The Artist Within Me
I regret that I have turned artists into my heroes at various points in my life. I’ve always done that with actors. But then started doing it with writers, musicians, and stand-up comedians too. It started with Shahrukh Khan. Perfect boyfriend, perfect lover, perfect son, perfect father. I send out a prayer every day that he not be accused of sexual assault.
Really, this turning of the artist into a hero extends to any individual within whom creativity and fame meet each other. In a flash, the artist becomes the mouthpiece of an entire culture. And then just as easily as I glorify the artist, do I then demean them, vilify them, and knock them off that pedestal. On which I put them. Needless to say, I never really see them for who they are. I see them only as a representation of my hopes, my desires, my fantasies. And when they for a moment stop representing them, when they for a moment slip up, I quickly tear them down. “Those are my hopes, desires, and fantasies that you’re messing around with, you asshole, I cannot allow you to do that”.
And I think that speaks to how I have treated the artist within me. The artist within me as well, hangs by a slender thread. I remember the messages he received when I was a teenager, languishing in school, trying so hard to wrest just two hours every week from Math and Science to go to theatre classes or practice a play with my classmates. “As long as you don’t waste too much time on it! As long as it doesn’t interfere with your studies! As long as you win a prize! As long as you’re good at it!”. Christ, it’s a play for a fucking school assembly! Leave us kids alone!
My creativity was always contingent upon it being channelled in a way that brought me validation and adulation. Which is why I never took up art forms indiscriminately. No, only the art forms at which I was immediately good, and immediately competent. Which essentially ruled out any room for trying, for learning, for failing, for exploration. And more importantly, for just doing something for the sake of it. Without an agenda.
I tied creativity to being skillful, and good, and I gathered that it was to be aimed only towards public consumption and appreciation. Which sounded fucking exhausting. And so, the artist within me shrunk back in fear. “Oh I thought we were just having some fun here. I didn’t know you were going to take this so seriously”. And I grew up, believing that creativity really has no place in the adult world. Believing that what’s more important is work, and money and safety. And if creativity cannot lead me to that holy trifecta, then it really is no good. What a genius I was. With that belief I essentially condemned myself and the majority of humanity to an existence devoid of creativity.
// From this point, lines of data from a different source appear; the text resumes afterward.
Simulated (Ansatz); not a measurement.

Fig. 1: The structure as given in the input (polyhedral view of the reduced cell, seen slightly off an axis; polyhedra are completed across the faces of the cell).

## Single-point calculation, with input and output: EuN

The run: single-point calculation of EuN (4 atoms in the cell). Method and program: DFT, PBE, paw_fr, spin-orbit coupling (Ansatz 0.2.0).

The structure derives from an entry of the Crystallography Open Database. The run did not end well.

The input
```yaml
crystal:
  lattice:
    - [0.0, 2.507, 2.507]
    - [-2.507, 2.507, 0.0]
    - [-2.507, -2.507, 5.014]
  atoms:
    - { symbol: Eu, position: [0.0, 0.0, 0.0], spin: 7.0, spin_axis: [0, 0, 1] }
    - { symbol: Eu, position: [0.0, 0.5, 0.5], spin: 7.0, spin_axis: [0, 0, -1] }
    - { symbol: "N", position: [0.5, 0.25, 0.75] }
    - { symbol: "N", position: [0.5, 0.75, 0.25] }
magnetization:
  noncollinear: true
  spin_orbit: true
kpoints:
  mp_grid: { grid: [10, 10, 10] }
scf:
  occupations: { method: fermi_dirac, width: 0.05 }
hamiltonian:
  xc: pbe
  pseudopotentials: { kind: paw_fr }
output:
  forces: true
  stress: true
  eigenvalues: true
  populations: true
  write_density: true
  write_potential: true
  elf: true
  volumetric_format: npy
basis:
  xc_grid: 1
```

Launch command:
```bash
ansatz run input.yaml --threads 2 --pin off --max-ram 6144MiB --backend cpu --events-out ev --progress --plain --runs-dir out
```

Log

Which is why I’m so critical and exacting of any creativity that I come across. And I think I measure the worth of artists against these insane standards of excellence because that’s what I hold the artist within myself to. The implication thus is that if the artist within someone else does show up, then they had better be damn good. Because what right does your artist have to show up, while my own artist cowers in a corner.
And at least the way I have seen it, the respectable artist doesn’t just create art. No, they must create good art. Today, the artist’s art needs to have some sort of moral, ethical, social responsibility. If your art isn’t uprooting power structures, then I’m sorry, it’s too low-brow. It’s too frivolous.
Why the fuck can’t I be frivolous. Why am I turning my only hope of spontaneity into something serious? Isn’t the world serious enough? I’m so scared and bitter, aren’t I. Because the world and its institutions and its supposed saviours have failed us so miserably. And I want someone to come in and fix this. And I have put that responsibility of being saved on the artist. The activist artist or the philosopher artist is one of my most revered figures. The one who straddles creativity and societal responsibility.
When that’s the fucking standard, no wonder the artist within me is so scared to come out. The artist within me then has to make some sort of a point. But there is no point to creativity. Creativity needs no point. I direct my need for a hero to the artist outside of me, because the artist within me has no hope of being a hero. But maybe he doesn’t need to be a hero. Maybe he just needs to be my hero. My hero, simply because he likes to have so much fun. And that’s a pretty heroic thing to do. To have fun.